Unicode Cheat Sheet
Unicode (UTF-8) with PHP 8.0, MariaDB 10.4 / MySQL 8.0 and HTML5 Cheat Sheet
1. Conversion
1.1. How to transform file encoding
Example with PHP files on Linux:
find . -name "*.php"-exec iconv-f ISO-8859-1 -t UTF-8{} -o /path/to/utf8_files/{} \;
1.2. How to transform character encoding in MySQL databases
Procedure [1] (use the INFORMATION_SCHEMA database to build a script automatically):
- create a temporary, identical structure in a new database,
- copy all data to that structure,
- drop the initial structure and
- recreate it with the new character encoding:
-
CHARACTER SET utf8mb4 COLLATE utf8mb4_unicode_520_ci
-
- Check the maximum length of columns and index keys [2]

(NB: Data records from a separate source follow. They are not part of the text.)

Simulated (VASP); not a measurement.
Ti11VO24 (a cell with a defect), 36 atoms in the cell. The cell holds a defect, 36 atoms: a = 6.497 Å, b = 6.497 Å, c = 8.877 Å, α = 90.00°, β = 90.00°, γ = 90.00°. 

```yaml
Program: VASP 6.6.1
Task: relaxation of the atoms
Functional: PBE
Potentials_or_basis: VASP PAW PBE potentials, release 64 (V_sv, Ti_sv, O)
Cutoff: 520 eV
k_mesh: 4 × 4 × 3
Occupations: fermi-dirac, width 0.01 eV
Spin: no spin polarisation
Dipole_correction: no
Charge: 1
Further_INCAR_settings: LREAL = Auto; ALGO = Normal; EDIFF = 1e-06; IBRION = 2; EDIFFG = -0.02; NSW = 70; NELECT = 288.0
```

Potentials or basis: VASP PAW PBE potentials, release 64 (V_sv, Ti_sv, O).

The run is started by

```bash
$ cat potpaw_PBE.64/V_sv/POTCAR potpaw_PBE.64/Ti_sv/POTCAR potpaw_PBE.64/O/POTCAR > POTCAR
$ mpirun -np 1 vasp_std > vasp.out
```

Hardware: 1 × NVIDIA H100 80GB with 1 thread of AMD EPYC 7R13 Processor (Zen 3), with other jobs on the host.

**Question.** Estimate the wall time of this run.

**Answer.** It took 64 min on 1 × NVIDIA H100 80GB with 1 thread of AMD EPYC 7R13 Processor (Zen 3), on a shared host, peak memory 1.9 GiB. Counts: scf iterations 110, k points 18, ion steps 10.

- Copy all data from the temporary structure to the new structure, converting all texts the new encoding, and finally
- Drop the temporary structure.
2. Configuration
2.1. HTTP and HTML
In php.ini [1]:
default_charset = UTF-8
or in httpd.conf or .htaccess [5]:
AddDefaultCharset UTF-8
or in the PHP code [5]:
header('Content-type: text/html; charset=UTF-8');
Additionally, put this in you HTML <head> block:
<meta charset="utf-8">
2.2. PHP
In php.ini [1.1]:
mbstring.language = Neutral mbstring.internal_encoding = UTF-8 mbstring.encoding_translation = On mbstring.http_input = auto mbstring.http_output = UTF-8 mbstring.detect_order = auto mbstring.substitute_character = none
or in httpd.conf or .htaccess:
php_value <php.ini directive> <value>
or in the PHP code [3] [1]:
mb_internal_encoding('UTF-8'); mb_http_output('UTF-8'); mb_detect_order('auto'); mb_substitute_character('none');
2.3. Verifications [4]
Run this small PHP script:
if ( ! extension_loaded('mbstring')) { die('mb functions not loaded'); } if (1 != preg_match('/^.{1}$/u', "ñ", $UTF8_ar)) { die('PCRE is not compiled with UTF-8 support'); } exit('ok');
3. MySQL Code
3.1. MySQL
Right after each connection, call [5] [2]:
SET NAMES 'utf8mb4';
SET collation_connection = 'utf8mb4_unicode_520_ci';
3.2. Ordering in MySQL
Ordering in MySQL or MariaDB depends on the collation you choose. Detailed information about this subject may be found in the documentation on MySQL.com [2]. Look especially at the Unicode Character Sets section.
Examples:
-
utf8mb4_unicode_520_ci
is based on UCA 5.2.0 weight keys (UCA 5.2.0), -
utf8mb4_0900_ai_ci
is based on UCA 9.0.0 weight keys (UCA 9.0.0).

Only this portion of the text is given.